Out-Law News 3 min. read

Apple's 'cool' design not infringed by Samsung tablet computers, High Court rules


The design of three versions of Samsung's Galaxy Tablet device do not infringe on registered design rights belonging to Apple, the UK High Court has ruled.

Apple had claimed that versions 10.1, 8.9 and 7.7 of Samsung's Galaxy Tablets infringed on its Community design rights, but Mr Justice Birss QC disagreed.

The judge said that though he initially thought the Samsung products looked "similar" to Apple's protected design, an 'informed user' would not have thought the same. Although Samsung's devices looked near-identical to Apple's design from the front, that fact only meant that informed users would more prominently notice the differences at the sides and back, he said.

"From the front both the Apple design and the Samsung tablets look like members of the same, pre-existing family," Mr Justice Birss QC said in the ruling. "As a result, the significance of that similarity overall is much reduced and the informed user's attention to the differences at the back and sides will be enhanced considerably."

"The informed user's overall impression of each of the Samsung Galaxy Tablets is the following. From the front they belong to the family which includes the Apple design; but the Samsung products are very thin, almost insubstantial members of that family with unusual details on the back. They do not have the same understated and extreme simplicity which is possessed by the Apple design. They are not as cool. The overall impression produced is different. The Samsung tablets do not infringe Apple's registered design," he said.

A registered Community design is a monopoly right for the appearance of the whole or part of a product resulting from the features of, in particular, the lines, contours, colours, shape, texture and materials of the product or its ornamentation.

Applications are filed at the Office for Harmonisation in the Internal Market (OHIM). Approved Community designs cover all 25 member states of the European Union.

In order to qualify for Community design rights, designs must be new and have individual character.

Under the EU's Regulation on Community design rights a design is said to be new if it differs from known designs by more than "immaterial details". To have individual character the designs must give an "informed user" a different "overall impression" from their "overall impression" from other known designs. "In assessing individual character, the degree of freedom of the designer in developing the design shall be taken into consideration," according to the Regulation.

Designers can obtain up to 25 years worth of protection over registered Community designs, although the protection has to be renewed every five years.

Mr Justice Birss QC said that the 'informed user' for the purposes of this case were individuals who used handheld tablet computers. He also said that Apple's iPad and iPad2 devices were not "identical" to the design registered to the company and that it "would be a matter of debate" whether or not either device fell "within the scope of protection". Samsung has asked the OHIM to invalidate Apple's rights to its protected Community design.

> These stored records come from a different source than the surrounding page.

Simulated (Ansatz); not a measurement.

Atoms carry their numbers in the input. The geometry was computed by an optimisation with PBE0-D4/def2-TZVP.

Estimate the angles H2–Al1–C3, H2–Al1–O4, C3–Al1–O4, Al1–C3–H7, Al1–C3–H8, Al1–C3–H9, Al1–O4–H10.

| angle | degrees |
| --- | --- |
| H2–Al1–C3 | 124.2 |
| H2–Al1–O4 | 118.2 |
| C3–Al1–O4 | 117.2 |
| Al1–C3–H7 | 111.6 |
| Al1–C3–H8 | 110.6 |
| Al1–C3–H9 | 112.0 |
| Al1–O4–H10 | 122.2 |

Products which are not exactly the same as Community registered designs may still fall within the scope of protection of those designs, Mr Justice Birss QC said. He added that "copying is irrelevant to the issue of infringement" and that the scope of protection of designs was dependent on how the protected design and the alleged infringing designs are considered "side by side" as well as what the observations of informed users are.

"Although no doubt minute scrutiny by the informed user is not the right approach, attention to detail matters," the judge said.

"Apple has now lost two recent cases at the High Court, one in a patents case against HTC and now this one in relation to design rights against Samsung," intellectual property law expert Deborah Bould of Pinsent Masons, the law firm behind Out-Law.com, said. "The result of these rulings is that the risk of being sued by Apple for 'me too' tablets and smartphones has reduced to some extent, although Apple does have a large patent portfolio which provides it with other ammunition to use on competitors."

"One of the interesting points from the ruling was Mr Justice Birss QC's finding that informed users are used to seeing flat, simple, thin rimmed front screens. As a result he said that these design features do not stand out to any significant extent and their impact should not be over emphasised," Bould added.

The High Court case was the first "substantive" ruling within the EU on the issue of whether Apple's design rights are infringed by Samsung's devices, Mr Justice Birss QC said. Apple and Samsung have been embroiled in a lengthy global dispute over intellectual property rights.

Last year a German court issued a preliminary pan-EU injunction banning Samsung tablet computers being sold on account that they infringed Apple's design rights, but that design was overturned on appeal. A preliminary injunction banning Samsung tablets from sale in Germany was issued by the court under unfair competition laws though.

Apple has failed to obtain bans against Samsung tablets in the Netherlands though, where two courts have rejected the company's claim in preliminary proceedings that Samsung has infringed on its rights.

The European Commission is currently investigating whether Samsung abused a dominant market position in the mobile phone industry. The Commission said that Samsung was obliged to licence the use of patents relating to 3G mobile and wireless technology to rivals on fair, reasonable and non-discriminatory (FRAND) terms but may have breached this requirement when trying to enforce its patent rights against those rivals, including Apple, in court.